Comparing the cost and difficulty of updating systems from several automakers

While running some errands, the infotainment system in the BMW I was driving told me to turn down a road that didn’t exist. Of course, I was confused. Clearly, the factory navigation was confused too. But the car I was driving wasn’t even a year old and the road change wasn’t recent. How could this be?

When using apps like Google Maps or Waze for navigation on a smartphone, you’re getting the latest map and POI (points-of-interest) data. That’s not the case with in-car navigation systems. Sure, companies like BMW offer free over-the-air (OTA) updates but, based upon my experience, the updates come far too slowly. Yes, there are ways to integrate your smartphone into a car—Apple CarPlay and Android Auto—but most of these systems aren’t yet as good or fully cohesive compared to a factory setup. So I decided to dig into the procedure for updating the map and POI database for factory navigation systems with a selection of manufacturers.

BMW

As noted, BMW offers no-charge OTA updates—regional map data sent via 4G—for three years. The company breaks down the U.S. into 13 regions and only one region is updated, not the complete national map database. In theory, one free national map update is available at the dealer but you need to push for this as not all BMW dealers are aware of this setup. Once the three years are up (or if you want a second national map update sooner), updates cost around $200 from the dealer.
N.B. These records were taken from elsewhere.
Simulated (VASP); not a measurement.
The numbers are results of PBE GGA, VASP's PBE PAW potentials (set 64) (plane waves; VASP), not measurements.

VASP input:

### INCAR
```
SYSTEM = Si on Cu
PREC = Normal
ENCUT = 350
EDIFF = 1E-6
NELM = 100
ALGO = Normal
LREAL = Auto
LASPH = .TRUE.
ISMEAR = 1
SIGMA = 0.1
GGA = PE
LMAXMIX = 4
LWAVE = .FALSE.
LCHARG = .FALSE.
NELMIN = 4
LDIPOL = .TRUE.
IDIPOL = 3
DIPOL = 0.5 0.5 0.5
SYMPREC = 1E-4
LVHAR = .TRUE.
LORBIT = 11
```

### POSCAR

My wife’s 2018 BMW 330i xDrive Sports Wagon was built in July of 2017 and shipped from the factory with map database ‘2017-1’ (the first of four updates in 2017). The car automatically updated to 2017-2 but that didn’t happen until March of 2018 and it was just the regional update (Michigan, Wisconsin, Indiana and Illinois). The rest of the database was still stuck at 2017-1. Map update 2018-1 was released in March of 2018 but BMW was still pushing out the older 2017-2 regional updates via OTA at that time.

Audi

Audi’s setup is a bit more complicated but does offer some further control and update options for the customer. As long as you have Audi Connect PRIME ($199 for six months or $499 for 18 months), vehicles can get 3-5 free OTA map updates (both national and regional updates), depending on the build date for the vehicle. These updates usually come out twice a year. You can also update the map database at no charge without an Audi Connect PRIME subscription. This is done via the My Audi website by downloading the map updates to an SD card and then uploading the information to the car via that SD card. The same number of updates applies—three to five free updates, depending on the build date of the car. Once those free updates are finished, you can work with your Audi dealership to purchase future updates.

Mercedes-Benz

The Mercedes-Benz setup is quite simple but can’t be done by the owner. Updates are free via a visit to the Mercedes dealership for three years. After that, maps updates each cost around $250.

Cadillac

Map updates cost about $160 each and can be ordered online.

Volvo

With apologies to Cadillac, Volvo has the Cadillac of setups. The company offers “lifetime” (“at least until 2025”) free map updates via USB. This is done via a rather slick website. The site informs you exactly when the latest map update was released and notes the latest version so you can compare that to what’s currently loaded into your vehicle. The page also tells you the file size for the download, so you know exactly what size USB drive is needed. Additionally, you’re able to choose between a full national update or a smaller regional update. You can also download free voice control and Gracenote (music database) updates. As an added bonus, Volvo includes free INRIX (4G) live traffic as part of Volvo Cloud and there’s no current timeline for that no-charge feature to end (other companies offer free live traffic too but not with the timeline of Volvo). Owners can also have their map database updated at Volvo dealerships during no-charge software updates (though some dealers may charge for the labor for the map update).

Overall, it’s clear Volvo has the best arrangement when it comes to updating factory map databases. Given the fact that nearly everybody has a smartphone in their pocket, it’s important for car manufacturers to get with the program if they expect owners to keep paying extra for factory navigation systems. All car companies should offer customers free USB map updates via a download from a website or handle it at no extra charge when a car is serviced at the dealership. It’s yet another way to keep the customer returning to the dealership versus going to independent garages.